New York City paid Mckinsey $4m to conduct a feasibility study on whether trash bins are better than leaving garbage on the street.
The deck is 95-slides long and titled “The Future of Trash”.
Some highlights:
![▫️](https://abs.twimg.com/emoji/v2/svg/25ab.svg)
The official term is “containerization”, which is the “storage of waste in sealed, rodent-proof receptacles rather than in plastic bags placed directly on the curb.”
![▫️](https://abs.twimg.com/emoji/v2/svg/25ab.svg)
Two main types of containerization: 1) individual bins for low density locales; 2) shared containers for high-density.
![▫️](https://abs.twimg.com/emoji/v2/svg/25ab.svg)
NYC needs to clean up 24,000,000lbs of garbage a day
![▫️](https://abs.twimg.com/emoji/v2/svg/25ab.svg)
Containerization has only become the norm worldwide in major cities in the past 15 years.
![▫️](https://abs.twimg.com/emoji/v2/svg/25ab.svg)
New York City first considered containerization in the 1970s but never conducted a feasibility study until now (Mckinsey’s sales team has been dropping the ball)
![▫️](https://abs.twimg.com/emoji/v2/svg/25ab.svg)

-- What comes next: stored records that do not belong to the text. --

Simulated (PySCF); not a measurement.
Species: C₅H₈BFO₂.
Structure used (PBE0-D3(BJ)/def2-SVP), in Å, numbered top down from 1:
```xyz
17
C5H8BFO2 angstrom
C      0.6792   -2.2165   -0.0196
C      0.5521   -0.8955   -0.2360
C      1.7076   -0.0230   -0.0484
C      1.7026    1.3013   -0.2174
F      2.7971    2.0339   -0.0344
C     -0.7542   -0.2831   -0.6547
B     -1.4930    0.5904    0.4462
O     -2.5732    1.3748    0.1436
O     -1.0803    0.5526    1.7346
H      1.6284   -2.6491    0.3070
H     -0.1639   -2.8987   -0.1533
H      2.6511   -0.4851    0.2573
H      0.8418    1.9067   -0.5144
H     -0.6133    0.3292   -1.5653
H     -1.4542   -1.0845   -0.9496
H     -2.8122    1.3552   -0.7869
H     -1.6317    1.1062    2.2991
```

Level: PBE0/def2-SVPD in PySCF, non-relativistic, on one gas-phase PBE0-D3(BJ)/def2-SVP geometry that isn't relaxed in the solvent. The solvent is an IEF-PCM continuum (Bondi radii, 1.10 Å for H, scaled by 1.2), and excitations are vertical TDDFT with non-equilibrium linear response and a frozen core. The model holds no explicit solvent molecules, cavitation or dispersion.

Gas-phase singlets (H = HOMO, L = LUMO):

Key considerations for container viability:
• POPULATION DENSITY: NYC has 30k residents per square mile (more dense than comparable big cities)
• BUILT ENVIRONMENT: Few places to “hide” containers due to history of infrastructure development.
• WEATHER: Snow creates challenges for “mechanized collection” in the winter.
• CURB SPACE: Mostly taken up by bus stops, bike lanes, outdoor dining and fire hydrants.
• COLLECTION FREQUENCY: NYC needs to double frequency of pick-up for estimated speed of trash that bins would accumulate.
• FLEET: A new garbage truck will needs to be designed to collect rolling bins at scale.
![▫️](https://abs.twimg.com/emoji/v2/svg/25ab.svg)
The proposed solution (literally garbage bins and shared containers) covers 89% of NYC streets and 77% of residential tonnage.
![▫️](https://abs.twimg.com/emoji/v2/svg/25ab.svg)
The three case studies — because you gotta have solid case studies — are Amsterdam, Paris and Barcelona.
![▫️](https://abs.twimg.com/emoji/v2/svg/25ab.svg)
There is a slide called “Why containerization matters” and three reasons are “rats”, “pedestrian obstruction” and “dirty streets” (the 21-year intern that did this slide billed at prob $10k an hour is my hero).
The study is actually pretty interesting.
I have no idea if $4m is a rip-off to learn that “yeah, we should put garbage in bins so rats don’t eat it” but I would have happily done it for 10-20% of that budget (and come to a similar conclusion).